Despite SCOTUS Smackdown, Biden Will Still Extract Billions From Taxpayers for Student Loans

With the Supreme Court’s decision to strike down President Joe Biden’s expansive student loan debt forgiveness plan on Friday, American taxpayers have dodged a $400 billion financial bullet. However, several major changes to the federal student loan program ushered in by Biden have remained legally unchallenged. While student loan forgiveness may be shelved for now, one remaining proposal will likely cause long-term damage.
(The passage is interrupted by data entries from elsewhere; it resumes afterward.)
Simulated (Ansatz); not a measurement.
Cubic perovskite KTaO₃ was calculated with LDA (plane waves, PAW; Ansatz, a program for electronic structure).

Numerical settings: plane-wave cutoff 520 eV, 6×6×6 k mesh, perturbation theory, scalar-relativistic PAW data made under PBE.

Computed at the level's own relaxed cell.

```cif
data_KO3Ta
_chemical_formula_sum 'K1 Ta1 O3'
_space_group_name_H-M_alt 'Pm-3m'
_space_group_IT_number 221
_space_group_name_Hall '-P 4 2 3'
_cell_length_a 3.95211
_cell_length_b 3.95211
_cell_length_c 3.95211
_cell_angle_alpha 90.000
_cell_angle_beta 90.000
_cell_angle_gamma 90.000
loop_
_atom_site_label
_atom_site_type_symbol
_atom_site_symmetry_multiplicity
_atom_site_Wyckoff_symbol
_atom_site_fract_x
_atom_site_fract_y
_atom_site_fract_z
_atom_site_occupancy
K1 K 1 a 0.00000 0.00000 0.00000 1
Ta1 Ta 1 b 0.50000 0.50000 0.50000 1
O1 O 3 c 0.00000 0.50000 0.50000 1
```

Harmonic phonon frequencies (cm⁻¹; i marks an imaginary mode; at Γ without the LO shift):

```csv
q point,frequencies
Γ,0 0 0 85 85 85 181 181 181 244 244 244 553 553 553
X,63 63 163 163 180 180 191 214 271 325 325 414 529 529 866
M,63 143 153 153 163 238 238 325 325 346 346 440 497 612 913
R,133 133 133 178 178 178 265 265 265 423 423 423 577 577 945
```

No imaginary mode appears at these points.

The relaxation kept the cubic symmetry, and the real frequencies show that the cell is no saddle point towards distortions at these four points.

When Biden announced his massive student loan forgiveness plan last August, he also announced several key changes to the existing federal student loan program—including a revamp of the income-driven repayment (IDR) plan, which allows borrowers with low incomes to pay a monthly amount tied to a portion of their income, with the remaining balance forgiven after a certain amount of on-time payments.

Under the old plan, undergraduate borrowers in an IDR must pay at least 10 percent of their “discretionary income,” defined as earnings above 150 percent of the federal poverty rate, for 20 years in order to have the remaining balance forgiven.

However, under the new plan, borrowers would have a radical reduction in the amount they would be expected to pay each month. Borrowers will only pay 5 percent of their discretionary income, or redefined income above 225 percent of the federal poverty rate, with forgiveness after 10 years if the balance is less than $12,000. Further, under the plan, if a borrower’s monthly payments are insufficient to cover interest, the government will cover the rest, and his balance will not grow. 

In all, the new IDR essentially turns student loans into grants, allowing students to pay back far less than they borrowed—with the leftover costs shifted onto taxpayers. One Brookings Institution analysis even predicted that under the new IDR, borrowers can expect to pay back only 50 cents per dollar borrowed. 

As Reason‘s Robby Soave wrote last August, “In the long-term, this aggressive move toward an income-driven model of repaying college loans will probably have a bigger impact—and that impact will be catastrophic. In fact, unless the government does something to constrain colleges’ ability to set their own prices, IDR could break the entire higher education financing system and lead to skyrocketing costs for taxpayers.”

The biggest effect of the new IDR is likely to be a rapid increase in college tuition, with graduate programs most affected. While dependent undergraduates can only borrow $27,000 over four years in federal student loans, graduate students have no such cap. As a result, the new IDR will encourage many graduate programs to push their costs higher and higher—and schools will likely justify the increase to students by directing them to take out an IDR to cover exorbitant tuition. 

Ironically, Biden’s student loan overhaul incentivizes colleges to hike their prices all while claiming to be a solution for too-costly college. The problem is that Biden’s plan views expensive college as an unfortunate yet inevitable evil. Instead of enacting policy solutions that would encourage schools to lower their prices—like restricting the supply of federal student loans—Biden proposes giving payouts to students who purchased an education at a higher price than they should have. And this payout is projected to cost taxpayers up to $360 billion over the next decade.